You know, there's no cameras in court, there's no recording,
there's no transcript the public have access to. We're relying
on the media to give us those reports.
Speaker 1 (20:34):
Yes, so it's the media who allow the Oh. I know,
this isn't rocket science. Everyone knows this. But it's the
media who shaped the how the public understand the story.
So right across the country, this is how people understand
not just what happened, but who these people are. And
you suddenly realize just how powerful it's shifting emphasis can be,
(20:56):
and how potentially damaging a shift of emphasis can be.
Speaker 4 (21:00):
I did catch a new story this morning that kind
of highlights that the court opened today with the coroner
telling people off for abusing the foster mother outside the
court yesterday.
Speaker 1 (21:10):
That's a really good point because it's the first thing
we hear is that there was a woman outside the
court yesterday as people were coming out. As William's foster
mother walks out, this woman outside the court starts yelling
abuse at her style. Oh, but also starts yelling her
(21:45):
name in public, which is obviously protected by these non
publication orders which haven't been put in place to protect
William's foster mother. They've been put in place to protect
other children who are associated with or have some connection
to her, so she started using her name. She abuses her.

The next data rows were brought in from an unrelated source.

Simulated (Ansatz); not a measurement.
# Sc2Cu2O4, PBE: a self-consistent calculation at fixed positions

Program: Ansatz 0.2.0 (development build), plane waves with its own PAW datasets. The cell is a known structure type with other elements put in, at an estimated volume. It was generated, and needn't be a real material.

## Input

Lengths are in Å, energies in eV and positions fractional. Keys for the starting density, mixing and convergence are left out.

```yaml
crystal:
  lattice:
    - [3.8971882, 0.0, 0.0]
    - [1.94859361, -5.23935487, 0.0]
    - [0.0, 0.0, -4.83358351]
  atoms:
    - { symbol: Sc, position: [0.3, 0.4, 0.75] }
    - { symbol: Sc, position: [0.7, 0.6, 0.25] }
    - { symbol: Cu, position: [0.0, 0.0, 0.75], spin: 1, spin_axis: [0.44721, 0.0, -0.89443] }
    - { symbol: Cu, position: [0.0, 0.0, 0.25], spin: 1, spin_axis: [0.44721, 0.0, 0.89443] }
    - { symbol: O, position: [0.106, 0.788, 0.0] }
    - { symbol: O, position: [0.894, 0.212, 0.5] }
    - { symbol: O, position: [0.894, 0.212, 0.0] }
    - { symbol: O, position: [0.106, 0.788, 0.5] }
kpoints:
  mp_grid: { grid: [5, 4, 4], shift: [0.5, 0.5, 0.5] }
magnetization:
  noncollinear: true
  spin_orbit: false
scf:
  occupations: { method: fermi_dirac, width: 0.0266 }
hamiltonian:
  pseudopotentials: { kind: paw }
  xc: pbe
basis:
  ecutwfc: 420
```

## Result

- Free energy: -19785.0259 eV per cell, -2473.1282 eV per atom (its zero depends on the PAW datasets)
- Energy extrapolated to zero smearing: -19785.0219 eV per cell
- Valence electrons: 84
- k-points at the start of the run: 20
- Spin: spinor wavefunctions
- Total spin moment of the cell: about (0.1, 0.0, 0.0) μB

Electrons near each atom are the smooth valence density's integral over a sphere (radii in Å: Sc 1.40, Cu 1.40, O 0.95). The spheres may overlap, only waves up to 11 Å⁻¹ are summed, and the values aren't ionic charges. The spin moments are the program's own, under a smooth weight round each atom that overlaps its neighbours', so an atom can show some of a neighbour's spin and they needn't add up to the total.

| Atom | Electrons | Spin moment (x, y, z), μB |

The TV cameras are rolling because they're all there to
(22:07):
get that footage of William's foster mother leaving court. But
then the coroner says this morning, how she's disappointed and
this must not occur. But it struck me this is
one of the problems with courts is they haven't kept
up with the technology. You've got all this technology in
now with social media where people are spreading facts and
lies as well outside of the court, including all this
(22:31):
stuff that people think or suspect or speculating about the
people involved in this case. It's all getting spread, but
it's trickling into the real world. It's having real world
effects on the real people involved. But what we did
see today was ours more evidence about the search. You
know the search. It was big, it was thorough, and
(22:53):
there's no evidence has been found to support the police theories.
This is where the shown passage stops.